Why we don’t ask for sample bottles

In our role as tasters, we avoid asking producer for bottles as much as possible. This allows us to taste freely and we reserve the right to even write about those wines that producers do not want a guide to evaluate.
One of the things that surprise producers who want to send us their wines is that we try to do without this. DoctorWine collaborators, in fact, prefer to taste wine during public events, at trade fairs, working with producer associations, serving as judges a wine contests, even international ones, during visits to estates and taking part in promotional tours or even just buying bottles at wine shops or on-line.
This way we limit, as much as possible, making any requests for sample bottles from wineries thus avoiding any problems and allowing us to be as transparent as possible. Of course, sometimes we do need to ask but this is less than 10% of the time. We only ask for sample bottles when there is no alternative, when there is no producer association or consortium around. But this is the exception while the rule is to find the wine elsewhere.
This method, which is a company choice and does not mean we think we are better than others, is something that truly amazes many producers because when they ask where they should send us their sample bottles, we tell them that we have tasted them already. This often occurs at Vinitaly or the various preview tastings that are staged between February and March.
For us it is a question of respect, of not bothering someone or embarrassing them. Some producers do not want to send samples of their wines for guide evaluation and they have every right to do so. We journalists, however, have the duty to report, a responsibility that is even sanctioned by law. By doing this we can freely and tranquilly taste all the wines that interest us regardless of whether the producer wants us to or not. We just need to organize ourselves and can do this without anyone’s permission.
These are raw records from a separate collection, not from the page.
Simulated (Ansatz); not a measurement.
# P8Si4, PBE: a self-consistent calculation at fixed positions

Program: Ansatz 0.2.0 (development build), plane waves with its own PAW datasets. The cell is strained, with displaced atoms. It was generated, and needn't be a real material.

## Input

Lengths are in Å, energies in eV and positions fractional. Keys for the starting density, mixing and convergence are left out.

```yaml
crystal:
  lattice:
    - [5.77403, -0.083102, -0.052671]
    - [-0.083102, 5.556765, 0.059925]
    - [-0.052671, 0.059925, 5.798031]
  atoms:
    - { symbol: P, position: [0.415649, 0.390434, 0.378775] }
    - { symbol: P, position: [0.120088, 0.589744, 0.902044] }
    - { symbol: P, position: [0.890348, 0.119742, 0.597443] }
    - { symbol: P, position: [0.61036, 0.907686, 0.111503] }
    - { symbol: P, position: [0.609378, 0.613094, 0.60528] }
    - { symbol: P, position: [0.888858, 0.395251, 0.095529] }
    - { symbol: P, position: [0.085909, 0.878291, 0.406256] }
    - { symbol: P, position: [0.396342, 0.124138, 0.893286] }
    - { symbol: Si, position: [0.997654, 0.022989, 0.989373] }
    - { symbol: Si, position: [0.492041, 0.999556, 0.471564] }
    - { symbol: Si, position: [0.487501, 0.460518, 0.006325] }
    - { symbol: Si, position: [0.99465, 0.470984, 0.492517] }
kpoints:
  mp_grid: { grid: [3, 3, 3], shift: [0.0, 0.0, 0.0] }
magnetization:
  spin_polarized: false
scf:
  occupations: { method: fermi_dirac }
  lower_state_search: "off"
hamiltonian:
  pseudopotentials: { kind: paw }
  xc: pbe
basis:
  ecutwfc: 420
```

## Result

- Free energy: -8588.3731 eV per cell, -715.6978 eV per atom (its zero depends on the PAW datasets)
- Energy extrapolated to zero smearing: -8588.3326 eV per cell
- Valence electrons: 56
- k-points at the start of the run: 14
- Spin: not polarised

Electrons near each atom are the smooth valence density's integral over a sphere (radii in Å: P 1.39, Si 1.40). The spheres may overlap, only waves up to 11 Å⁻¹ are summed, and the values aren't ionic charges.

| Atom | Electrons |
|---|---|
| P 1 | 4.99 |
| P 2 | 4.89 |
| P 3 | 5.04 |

I cannot say whether this is the best way of doing things. For sure it is a different approach and a more difficult one but it avoids embarrassment and suspicion. Compiling a guide with thousands of reviewed wines in the end can involve as many as 20,000 bottles, some of which risk ending up in channels that are anything but transparent. I will say no more. The approach we have adopted avoids such problems and this alone makes it a positive thing.